“I do take notes in the dark”, says Rafer Guzman.
Rafer Guzman is the film critic for Newsday, a daily newspaper that is primarily written for people living in Long Island. Guzman started out as a freelancer in San Francisco, but later in his career began writing music reviews, sometimes for free. He started at a small publication and over the years went into bigger publications.
As for education, Guzman has a bachelor’s degree in English Literature from the University of California at Berkeley and he graduated with a master’s degree in Journalism from Columbia University’s School of Journalism. “I’m still paying off my loans,” he says.
Before Guzman became the film critic for Newsday, he was a staff writer for The Wall Street Journal. There he covered travel and tourism for about four years. He said that it was “fun”, but it was not really what he wanted to do.
In 2002, Guzman became the rock critic for Newsday. He said that being a rock critic was exhausting and tiring. “With music, I got sick of it”, he says.
As a rock critic, he sometimes wrote only “one film review every other month”. However, after the whole Newsday film department quit by taking money in a buyout, Guzman became a full- time film critic.
Guzman now has to review about three to five movies a week. Guzman watches every wide release movies that comes out. “I see it all”, he says. Unlike with music, Guzman does not get sick of watching movies.
Guzman has to view movies ahead of time and most of the time he views movies in private screening rooms, which are mainly in midtown Manhattan, but he lives in Brooklyn.

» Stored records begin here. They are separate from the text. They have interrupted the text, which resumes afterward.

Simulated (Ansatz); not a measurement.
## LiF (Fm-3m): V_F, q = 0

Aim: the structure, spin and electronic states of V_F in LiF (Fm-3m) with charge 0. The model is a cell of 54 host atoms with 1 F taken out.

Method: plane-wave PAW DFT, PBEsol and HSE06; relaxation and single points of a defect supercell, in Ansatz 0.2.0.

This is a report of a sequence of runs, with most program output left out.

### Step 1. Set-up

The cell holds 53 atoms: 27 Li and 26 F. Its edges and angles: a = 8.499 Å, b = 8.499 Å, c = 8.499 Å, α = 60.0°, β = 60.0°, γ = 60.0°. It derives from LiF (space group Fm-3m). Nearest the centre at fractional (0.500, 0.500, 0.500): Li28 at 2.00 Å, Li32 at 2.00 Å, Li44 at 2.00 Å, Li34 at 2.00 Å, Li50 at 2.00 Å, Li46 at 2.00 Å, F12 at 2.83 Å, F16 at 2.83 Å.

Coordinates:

His favorite movie genre is action and his favorite director is Stanley Kubrick. His favorite Disney movies are Beauty and the Beast and Frozen.
Guzman enjoys his job even if he has to watch bad movies. “I think it is fun to watch bad movies because you can figure out why a bad movie is bad”, he says. Guzman has been a film critic for Newsday for around seven years now and he is happy with his job.